We are still within the Pesach Pause. Day 6 of 8. How has your Pesach journey been so far? Your alternative reality? Have you taken time to truly experience the Freedom you have? Have you learned anything new? Maybe and maybe not, don’t worry there is no judgment here! The good news is there is still time to explore and experience within the Pesach Pause. Even more lucky for us, our journey doesn’t stop when Pesach is over on Saturday night. In fact we have a long road ahead of us, 43 more days to be exact.

How can that be? What happens for 43 days? From the 2nd night of Passover until the night before Shavuot we count. We count the Omer. The reason I mention this now is because we are told to “count” in the Torah portion we read on the 8th day of Pesach, which falls this Shabbat. Specifically, “You shall count off seven weeks; start to count the seven weeks when the sickle is first put to the standing grain. Then you shall observe the Feast of Weeks (Shavuot) for the LORD your God, offering your freewill contribution according as the LORD your God has blessed you (Deuteronomy 16:9-10).” The original mention of this “counting” is in the Book of Leviticus (23:15-16), “You shall count from the eve of the second day of Pesach, when an omer of grain is to be brought as an offering, seven complete weeks. The day after the seventh week of your counting will make fifty days, and you shall present a new meal offering to G-d.” In ancient times this period of time, the counting of the omer, referred to the beginning of the barley harvest when the Jews would bring the first sheaves to the Temple, to thank G-d for the harvest. The word omer itself literally means “sheaf.” However as the world changed, and agriculture wasn’t the only thing Jews celebrated during the holidays, so did the meaning behind counting the omer.

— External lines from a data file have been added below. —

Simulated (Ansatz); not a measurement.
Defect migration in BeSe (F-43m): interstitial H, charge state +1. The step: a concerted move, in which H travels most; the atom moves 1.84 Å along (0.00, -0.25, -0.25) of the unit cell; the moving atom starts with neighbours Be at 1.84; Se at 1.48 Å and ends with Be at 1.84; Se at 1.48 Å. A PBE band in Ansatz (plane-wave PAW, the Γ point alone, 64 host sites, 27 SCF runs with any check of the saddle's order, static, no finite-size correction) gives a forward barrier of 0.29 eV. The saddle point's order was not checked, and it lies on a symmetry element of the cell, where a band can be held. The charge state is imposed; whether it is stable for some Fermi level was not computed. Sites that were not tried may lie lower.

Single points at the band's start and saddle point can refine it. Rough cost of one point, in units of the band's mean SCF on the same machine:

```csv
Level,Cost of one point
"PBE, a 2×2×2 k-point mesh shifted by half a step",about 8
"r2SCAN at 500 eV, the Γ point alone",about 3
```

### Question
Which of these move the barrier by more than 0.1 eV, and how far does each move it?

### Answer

Keeping this in mind, today Shavuot also marks the time when we received the Torah at Mt. Sinai, the core of our People. So, the counting of the Omer now not only celebrates our agricultural bounty, but also guides our steps between gaining our Freedom (Pesach) and our journey in the desert, until we reached the base of Mt. Sinai, and G-d gave us Torah (Shavuot). Each day we say a blessing to count the days, “Baruch atah Adonai eloheinu melech haolam, asher kiddishanu b’mitzvotav v’tzivanu al sefirat haOmer. Blessed are You, Lord our G-d, King of the universe whose mitzvot add holiness to our lives and who gave us the mitzvah of counting the Omer.” Then we specify the day we are counting, “Hayom yom ____ la’omer. Today is the ____ of the Omer.” Each day we mark this huge journey in our History. This was the journey towards our Peoplehood. A journey we should not forget. A journey that G-d urges us to be a part of every year.

So tonight when the Yom Tov begins, the beginning of the end of Pesach, and tomorrow night when Shabbat begins, until the night before Shavuot, remember our journey. Count the Omer. Each night think about what it means to be Jewish. Think about what your Jewish identity means to you. Think about how you want to be in the world. Reflect on how your History, the Jewishness in your blood, and who you are as a person can change the world, make a difference, make the world a better place. Take the 43 days we have left of the Omer and go on a journey with yourself, your family, and your friends. Be inspired by our past, be inspired by who you are, and be inspired by all the possibilities that the future holds.

Chag Sameach and tomorrow night Shabbat Shalom!